HOHENFELS, Germany, April 30 - At the U.S. Army's combat training center in Hohenfels on Thursday, several senior officers outlined why a continued American presence in Germany remains strategically and operationally important, amid a White House review of whether to reduce U.S. troop levels in the country.
Officers who spoke with visiting journalists highlighted three primary benefits of the U.S. footprint here: deterring potential adversaries, conducting realistic combat training with allied forces on European terrain, and integrating battlefield lessons observed from the nearby conflict in Ukraine. Those benefits, they said, are evident in the kinds of large-scale exercises that Hohenfels hosts.
Germany is home to the U.S. military's largest European presence, with some 35,000 active-duty personnel, and serves as a central training hub. The Hohenfels facility itself covers roughly 163-square kilometers of forest and terrain and is the U.S. Army's only combat training center located outside the United States. It stages multinational training events for U.S. forces alongside NATO and partner militaries.
On Thursday the unit on site was conducting a demanding 10-day exercise, now a week underway, that tested armored maneuver, evasion of an opposing force and coping with an array of surveillance and attack drones. The brigade engaged at Hohenfels has been concluding a nine-month deployment in Poland and other parts of Eastern Europe as part of a U.S. Army-led effort to support NATO while sharpening readiness and strengthening ties between allied and partner forces.
"Their presence in Europe shows potential adversaries that in the event of a conflict that they're going to face the most ready, trained, lethal fighting force, and not just the United States, but the United States and its NATO allies," said Colonel Michael Ziegelhofer, the brigade commander. "The fact that we're out here represents, you know, really our country's support for NATO and our allies."
Standing on the edge of a small, constructed mock town used for urban training, Ziegelhofer emphasized the importance of working with other nations. "If a crisis were to take place over here, we'd be in the fight together, so training like this helps us to build the interoperability, not just with the equipment that we have, but between the people and the systems and the processes in our unit," he said.
He added that the brigade's deployment across Europe has included extensive exposure to drones. "We worked all the way from learning how to fly them to getting pretty sophisticated in understanding the systems and processes, both in using them ourselves and how to counter the enemy's use of those since we've been over here," Ziegelhofer said.
Lieutenant Colonel Michael Cryer, the commander of the opposition force permanently assigned to the Hohenfels training area - known within the facility as the "warrior" battalion - said the Russia-Ukraine war has influenced training emphases. He pointed to the rapid evolution of drones and electronic warfare in that conflict and how adversaries and defenders continually adapt.
"It's been a cat-and-mouse game, as you've seen in Ukraine," Cryer said. "Where one side develops this capability, another side develops a countermeasure."
Cryer also described a persistent operational challenge: remaining able to execute offensive options while being subject to near-constant aerial surveillance by drones. "It is nearly impossible to hide," he said. "Across the army, we haven't totally come to grips with that."

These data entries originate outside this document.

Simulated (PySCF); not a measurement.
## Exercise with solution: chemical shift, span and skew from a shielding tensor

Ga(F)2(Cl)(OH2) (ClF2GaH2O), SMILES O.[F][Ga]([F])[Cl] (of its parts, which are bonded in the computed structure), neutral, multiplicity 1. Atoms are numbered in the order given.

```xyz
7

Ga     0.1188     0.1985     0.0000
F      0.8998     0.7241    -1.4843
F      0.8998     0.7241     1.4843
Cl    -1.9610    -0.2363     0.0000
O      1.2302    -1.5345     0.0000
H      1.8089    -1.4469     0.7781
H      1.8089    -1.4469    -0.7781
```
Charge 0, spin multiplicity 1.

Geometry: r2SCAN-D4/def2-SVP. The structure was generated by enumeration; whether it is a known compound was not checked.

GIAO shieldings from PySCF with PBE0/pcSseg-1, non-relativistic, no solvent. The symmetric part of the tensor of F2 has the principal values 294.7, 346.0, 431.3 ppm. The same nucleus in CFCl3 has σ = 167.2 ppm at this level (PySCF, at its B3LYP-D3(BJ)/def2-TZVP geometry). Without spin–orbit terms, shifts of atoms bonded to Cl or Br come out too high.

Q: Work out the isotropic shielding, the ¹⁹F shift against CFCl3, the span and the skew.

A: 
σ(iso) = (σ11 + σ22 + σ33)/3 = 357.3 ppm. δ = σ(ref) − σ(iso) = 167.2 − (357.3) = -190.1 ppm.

Requests for comment about how a potential reduction in troop numbers would affect operations in Germany went unanswered by U.S. Army in Europe and Africa and by the European Command at the time of the visit.
The officers' remarks framed the training center's activities as both a demonstration of alliance cohesion and a practical venue for adapting tactics and procedures to contemporary threats. The exercises at Hohenfels combine maneuvers involving armored units, opposing forces roles, and training on the integration and countering of unmanned systems - all elements commanders say are essential to maintaining readiness and deterrence in Europe.
As the review of U.S. force posture continues at the national level, the officers at Hohenfels and the units rotating through the facility are focused on preparing for complex, multi-domain operations alongside NATO partners, while working through the operational challenges posed by new technologies and battlefield dynamics.